Patna, Feb. 19: Never fire at the king; but if you do, make sure that he is killed. Arun Jaitley, senior BJP leader, recalled the lesson from British history and wondered if Ram Vilas Paswan had bitten off more than he could chew.
With barely four days to go for the crucial third phase of polling in Bihar ' elections will be held in 91 seats ' it is still not clear if Paswan will have the last laugh or if he has closed all options for himself.
From the time he declared that he would urge the Congress to instal a Muslim chief minister to his statement that he himself is the strongest contender for the chair, Paswan has managed to give confusing signals. In between, he asserted that he would favour President's rule for two years in case of a hung House. The last straw has been his statement that even chief minister Rabri Devi would lose her security deposit in Raghopur.
The Congress can hardly gloss over the fact that the UPA government is heavily dependent on the support of the 64 Left members and the 25 Rashtriya Janata Dal members in the Lok Sabha. Paswan with his four MPs appears eminently dispensable. In any case, the Congress can hardly afford to offend Laloo Prasad Yadav unless he is utterly decimated in Bihar.
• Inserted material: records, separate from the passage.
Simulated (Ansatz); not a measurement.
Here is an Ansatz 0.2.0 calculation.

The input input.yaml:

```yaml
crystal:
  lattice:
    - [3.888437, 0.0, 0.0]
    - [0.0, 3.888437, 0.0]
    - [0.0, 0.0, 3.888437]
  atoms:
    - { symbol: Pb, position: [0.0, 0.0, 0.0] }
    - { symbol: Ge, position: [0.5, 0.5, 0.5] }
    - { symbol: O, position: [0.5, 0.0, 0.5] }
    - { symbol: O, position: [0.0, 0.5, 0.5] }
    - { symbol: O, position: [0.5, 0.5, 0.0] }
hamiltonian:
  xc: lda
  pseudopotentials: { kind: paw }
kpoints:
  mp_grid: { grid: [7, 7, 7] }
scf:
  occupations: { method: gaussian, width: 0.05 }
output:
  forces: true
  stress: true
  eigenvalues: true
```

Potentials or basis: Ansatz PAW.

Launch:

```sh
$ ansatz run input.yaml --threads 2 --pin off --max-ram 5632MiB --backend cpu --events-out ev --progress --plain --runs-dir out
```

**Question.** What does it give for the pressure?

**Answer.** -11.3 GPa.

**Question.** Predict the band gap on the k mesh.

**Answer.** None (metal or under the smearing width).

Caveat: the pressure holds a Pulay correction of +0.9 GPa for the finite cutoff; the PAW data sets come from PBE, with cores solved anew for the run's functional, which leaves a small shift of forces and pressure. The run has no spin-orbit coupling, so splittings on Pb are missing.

That is why Paswan is increasingly becoming an embarrassment for the Congress. Not even the most strident opponent of the RJD believes Rabri Devi will lose the election at Raghopur. The fact that Paswan made the statement, therefore, does appear to betray nervousness in the Lok Janshakti Party camp. This nervousness was betrayed by another senior LJP functionary yesterday, who complained about the Election Commission's alleged failure to conduct a fair election.
Paswan has conducted an energetic campaign and has evoked admiration from even his rivals. As dusk falls, he gets down from the helicopter and hits the road till late in the evening, telling everyone how he has arrived to deliver the state from the nightmare of Laloo Prasad-Rabri raj. A fine orator, he appears to have influenced his audience as well. But his trouble seems to be his poor credibility.
That Paswan has been a central minister since 1996 virtually without interruption ' barring when he voluntarily resigned after the Gujarat riots ' and the fact that he has shared a cosy relationship with senior BJP leaders is something the RJD has exploited to the hilt.
What's more important, he is seen to be poaching into the anti-Laloo Prasad space in the state. With his strident attacks on Laloo Prasad, there is apprehension even among his allies that in some seats he might end up hurting the prospects of forces ranged against the ruling dispensation.
There is also nervousness in the Congress, which believes Paswan can join hands with the NDA if necessary. BJP leaders are also convinced that despite his rhetoric, he would join hands with them if his political survival depends on it.
In politics, nobody rules out the possibility of Paswan and Nitish Kumar joining hands sans the BJP or, what appears far-fetched at present, an arrangement by which Laloo Prasad returns to Bihar as chief minister and Paswan gets his coveted railway ministry.
While there is near unanimity that he will play spoiler and most of his candidates will not win themselves but ensure that others lose, there is no way of predicting how many seats the LJP will bag. The most optimistic projection is that it will end up with anything between 20 and 30 seats.
The question in Bihar, therefore, is whether Paswan will emerge as kingmaker with his 30 MPs or whether the RJD will manage to win around 90 seats and form a government, with about 15 seats likely to be won by Left parties and about the same number by the Congress.
In this hypothetical scenario, he may not have much difficulty winning back the 10 or more RJD rebels who, too, are expected to win seats in the Assembly.